Yesterday I wrote about the misleading gun control claim being made by Hillary Clinton, i.e. that guns from Vermont were causing crime in New York. Today, Bernie Sanders took a shot a Clinton’s “credibility gap” over the same claim. Sanders team published a release on his campaign website Tuesday titled “Clinton’s Credibility Gap.” It reads:

Clinton’s credibility was questioned after she blamed Vermont for gun violence in New York. The charge backfired when The Washington Post called her assertion “significantly misleading.” Even Vermont Gov. Peter Shumlin, a Clinton backer, said she was wrong. “It is campaign season, therefore, things are sometimes said by all the candidates that sometimes aren’t entirely accurate,” Shumlin told Vermont reporters.

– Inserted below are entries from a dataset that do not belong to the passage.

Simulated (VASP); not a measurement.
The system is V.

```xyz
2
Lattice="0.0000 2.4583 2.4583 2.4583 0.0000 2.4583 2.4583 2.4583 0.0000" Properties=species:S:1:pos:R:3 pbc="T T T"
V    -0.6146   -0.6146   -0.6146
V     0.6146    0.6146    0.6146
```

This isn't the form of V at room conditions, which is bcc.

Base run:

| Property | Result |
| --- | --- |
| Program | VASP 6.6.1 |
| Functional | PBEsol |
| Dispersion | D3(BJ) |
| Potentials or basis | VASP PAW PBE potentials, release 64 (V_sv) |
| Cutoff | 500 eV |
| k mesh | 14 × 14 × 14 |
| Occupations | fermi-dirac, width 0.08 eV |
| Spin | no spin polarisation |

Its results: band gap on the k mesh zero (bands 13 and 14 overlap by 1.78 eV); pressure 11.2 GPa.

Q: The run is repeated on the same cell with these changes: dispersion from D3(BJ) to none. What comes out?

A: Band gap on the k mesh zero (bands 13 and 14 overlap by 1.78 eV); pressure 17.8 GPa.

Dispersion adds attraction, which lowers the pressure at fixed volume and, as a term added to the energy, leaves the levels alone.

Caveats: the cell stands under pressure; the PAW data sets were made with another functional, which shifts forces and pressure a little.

The Post awarded Clinton 3 Pinocchios for her claim which uses a per capita estimate of guns traced to other states by the NYPD. Here’s an excerpt from the Post’s fact check:

Candace McCoy, professor at City University of New York’s John Jay College of Criminal Justice, said per capita calculations are used to determine how likely a person in the population is to be threatened by a particular risk, such as the likelihood of a person being a victim of a violent crime.

“Here, the question is: if we want to cut off the supply line of guns into New York, what supply line is largest? That would not be Vermont,” McCoy said. For gun trafficking, it is “Iron Pipeline from the Southern states, garden hose from Vermont. It would be great to cut off both of them, but given the choice I would go with the pipeline.”

As I pointed out yesterday, official figures show that only 55 guns were traced back to Vermont by the NYPD in 2014. Furthermore, it is not clear if any of those guns were involved in violent crime. Having completely lost the argument on the facts, Clinton’s campaign spokesperson went on the attack, accusing Bernie Sanders of making an unfair character attack against Clinton:

Sanders is calling Clinton out on an intentionally misleading factoid about his own state. And he is referring, obliquely, to her habit of making misleading statements when under pressure. Note to Camp Clinton, that is not an unfair character attack. We only need look at the Post fact-checkers work on Clinton’s private email claims to see this is so (and the Post left some out). Even Politifact, which often seems to favor Democrats in its fact-checking, found 50% of Hillary Clinton’s statements to be half-true or worse. The fact that Clinton and her husband are known for this sort of thing is why she has the credibility gap she does in poll after poll.

Clearly, I’m not in Sanders’ camp, but the idea that he has crossed some line of decorum or violated a promise by tacitly touching on Hillary’s longstanding habit of tap-dancing around the truth is laughable. It’s especially laughable when her staff is protesting over a response to Clinton’s latest misleading statement, a calculated attempt to confuse voters which Clinton and her staff just spent a week rolling out.